The result was financial panic. Stock prices cratered, bond markets and money markets froze, and a string of institutions previously seen as rock-solid evaporated over the next few weeks. Wachovia, Washington Mutual, Countrywide Mortgage, and Merrill Lynch were among the fallen.

The decision not to save Fannie and Freddie set off a chain of events that ultimately gave policymakers no choice but to bail out the entire financial system. Only when the government went all-in, acquiring stakes and guaranteeing the debt and deposits of the biggest U.S. financial institutions, did the system’s free fall stop. Without such action the system would have collapsed and taken the economy with it. As it was, the financial system was brought to its knees and the U.S. economy was enveloped in what came to be known as the Great Recession—the sharpest economic contraction since the Great Depression of the 1930s.

Tidal Wave

A financial system exists to connect savers with borrowers, prudently investing a nation’s capital for the future. For decades, the U.S. system did this better than any in the world, efficiently putting the savings of American households to its best uses, producing benefits for savers, borrowers, and the broader economy.

The system had had its ups and downs. Pressed by competition and unshackled by regulators, bankers had tended to let their guard down in good times, making loans that even under reasonable assumptions were unlikely to be repaid. For a while, freely flowing credit masked the mistakes made by borrowers. But when defaults mounted, bankers pulled back, sometimes suddenly and all at once, triggering financial crises and recessions. Yet most times, the pain was short-lived and manageable.

Not so in the 2000s. For one thing, the scale of the financial system had grown. Along with the savings of American households, U.S.-based banks now managed a growing mountain of cash for savers in China, India, Brazil, and other developing economies. These nations were earning hundreds of billions of dollars per year in trade, as U.S. consumers snapped up the lower-priced apparel, furniture, toys, consumer electronics, and other goods they made.
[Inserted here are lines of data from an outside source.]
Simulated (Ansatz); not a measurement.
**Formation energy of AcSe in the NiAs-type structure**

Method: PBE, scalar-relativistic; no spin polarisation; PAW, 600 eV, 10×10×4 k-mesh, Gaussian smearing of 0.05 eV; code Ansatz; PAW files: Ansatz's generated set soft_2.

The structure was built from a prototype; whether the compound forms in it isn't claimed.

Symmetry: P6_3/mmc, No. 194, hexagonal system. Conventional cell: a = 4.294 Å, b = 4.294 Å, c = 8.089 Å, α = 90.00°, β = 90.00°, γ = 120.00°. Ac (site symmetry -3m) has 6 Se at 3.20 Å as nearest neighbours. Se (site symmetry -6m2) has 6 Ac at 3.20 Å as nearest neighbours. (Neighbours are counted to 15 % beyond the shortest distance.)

Adding to the emerging world’s cash hoard was the surge in global demand for energy, agriculture, and other commodities. Oil, which sold for $20 per barrel in 2000, surged to a record high of $120 per barrel by summer 2008. Commodity producers in the Middle East, South America, and Asia received a windfall, most of it in U.S. dollars.

All these dollars needed to be invested. At first, cautious emerging-world investors bought U.S. Treasury bonds, the safest of all investments. High returns weren’t as important as safety for these investors. Foreign holdings of Treasury bonds increased more than three-fold in the 2000s to $3 trillion, about half of all publicly held U.S. bonds. By the end of the decade, China alone owned nearly $1 trillion in Treasuries (see Figure 1.1).

Figure 1.1

Figure 1.1. Share of publicly traded Treasury debt owned by foreigners, %.

Source: U.S. Treasury Department

Yet as their Treasury holdings mounted, global investors grew more interested in achieving higher returns. They had little appetite for stocks, remembering the technology bust a few years earlier, when stock prices had fallen nearly in half. Real assets, such as businesses or office buildings, offered an alternative, but these investments required expertise that non-U.S. investors didn’t possess, and the political barriers were formidable. U.S. lawmakers had no problem selling the Chinese a Treasury bond but were queasy about allowing foreign ownership of large U.S. companies.

For overseas investors, the next best thing appeared to be bonds backed by mortgages. These seemed reasonably safe: U.S. house prices had not fallen since the 1930s Great Depression, and delinquency rates on mortgages were consistently low, even during recessions. Foreclosures were rare. Global investors also took comfort in the U.S. government’s participation in the housing market, directly through the FHA and implicitly through Fannie Mae and Freddie Mac. From U.S. Treasury bonds, it wasn’t much of a leap to investing in mortgage bonds issued and backed by Fannie and Freddie, and from there it seemed natural to move into privately issued securities backed by U.S. homeowners.